For those following this blog closely, you know CDP is developing the concept of a datatrust. Slightly less obvious may be the fact that we’re actually planning on building a datatrust too. As such, we have been have been following interesting privacy ideas and technologies for a few years now, by attending conferences, reading papers and talking to interesting folks.
Privacy Challenges with Aggregates
One of the key realizations that lead to the creation of CDP was that the data that is valuable for analysis (generally aggregate statistical data) is not, in principle, the data that concerns privacy advocates (identifiable, personal information). While that is true in many cases, the details are a bit more complicated.
I often quote the following statistic from Latanya Sweeney’s famous 2000 paper:
87% of people in the US can be uniquely identified by a combination of their zip code, their gender and their date of birth.

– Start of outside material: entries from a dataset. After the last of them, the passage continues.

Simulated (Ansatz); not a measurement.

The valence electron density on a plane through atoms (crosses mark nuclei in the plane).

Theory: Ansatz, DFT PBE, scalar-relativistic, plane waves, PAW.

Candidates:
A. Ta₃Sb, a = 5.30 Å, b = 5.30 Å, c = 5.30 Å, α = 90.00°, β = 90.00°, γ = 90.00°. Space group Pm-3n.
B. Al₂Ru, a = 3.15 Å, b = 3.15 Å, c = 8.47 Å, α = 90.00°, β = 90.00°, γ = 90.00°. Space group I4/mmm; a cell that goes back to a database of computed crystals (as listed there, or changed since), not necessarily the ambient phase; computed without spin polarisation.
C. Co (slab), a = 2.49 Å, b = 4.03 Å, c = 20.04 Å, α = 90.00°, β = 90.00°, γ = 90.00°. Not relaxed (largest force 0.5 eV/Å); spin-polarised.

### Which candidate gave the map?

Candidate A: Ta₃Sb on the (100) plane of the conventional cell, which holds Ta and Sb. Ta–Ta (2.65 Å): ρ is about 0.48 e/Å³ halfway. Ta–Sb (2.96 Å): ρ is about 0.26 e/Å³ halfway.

(Since then there has been some debate around that fact – Philippe Golle at PARC said in 2006 its really 63%.) But the fact remains that often your seemingly innocuous demographic data can actually be as unique a fingerprint as your social security number. A ways back I wrote about how it is standard practice for pollsters to tie a set of “anonymous” survey responses to any number of public databases that also contain those demographic details and tie your name(s), address(es), income, title(s), car(s), to your “anonymous” survey results. (Anonymous is in quotes because it’s CDP humor – we believe the term is used incorrectly most of the time.) It’s like the Statistician’s Edition of Trivial Pursuit. In fact, zip code, gender and birth date are just an example – the more characteristics of any person (or place or object or anything really) you collect, the more likely it is that the set is unique. How unique is the set of purchases on your monthly credit card statement?
This reality poses a potentially showstopping problem for the datatrust: sure, aggregates are probably fine most of the time, but if we want to store and allow analysis of highly sensitive data, how can we be sure identities won’t be derived from even the aggregates?
PINQ: Privacy Integrated Queries
Enter PINQ, just made public by Frank McSherry at Microsoft Research under the standard MSR license. PINQ or Privacy Integrated Queries, is an implementation of a concept called Differential Privacy (Cynthia Dwork’s paper seems to be a good overview before diving into the math behind it, Frank’s paper speaks to the PINQ in particular. There’s also a tutorial for those who want to get their hands dirty.) PINQ provides a layer between the data analyst and the datastore that ensures no privacy disclosures.
Wait, one better: It guarantees no privacy disclosures. How could that be?
Here’s an example: Imagine you record the heights of each of the people in your subway car in the morning, and calculate the average height. Then imagine that you also recorded each person’s zip code, gender and birth date. According to Sweeney above, if you calculated the “average” height of each combination of zip code, gender and birth date, you would not only know the exact height of 87% of the people on the car, but, with the help of some other public databases, you’d also know who they were.
Here’s where differential privacy helps. Take the height data you recorded (zip codes and all) and put it behind a differential privacy software wall. By adding just the right amount of noise to the results, you the analyst can query for statistical representations of all different combinations of the characteristics, and you’ll get an answer and a measure of the accuracy of the response. Instead of finding out that the average height was 5′ 5.23″, you might find out that the average height was 5′ 4″ +/- 0.75″. (I’m making these numbers up and over-simplifying.)
A Programmatic Privacy Guarantee
The guarantee of differential privacy in the above example is that if you remove any one person from the subway car dataset, and asked PINQ again for the average height, the answer would be the same (same level of accuracy) as the answer when they were included in the set.
For the analyst trying to understand the big picture, PINQ offers accurate answers and privacy. For the attacker (to use the security-lingo) seeking an individual’s data, PINQ offers answers so inaccurate they are useless.
What every prototype needs: Road Miles
Does it work? I’ve chatted with Frank a lot, and there seems to be a growing consensus in the research communities that it does; based on what I have seen I am very optimistic. However, at least right now, the guarantee is less of a concern than usability: How hard is it to understand a dataset when all you can extract from it are noisy aggregates? We’re hoping that it is more useful than not having any access to certain sensitive datasets, but we don’t know yet.
So what will we be doing for the next few months? Taking PINQ out on the highway. And trying to figure out what role it can play in the datatrust. We’ll keep you posted!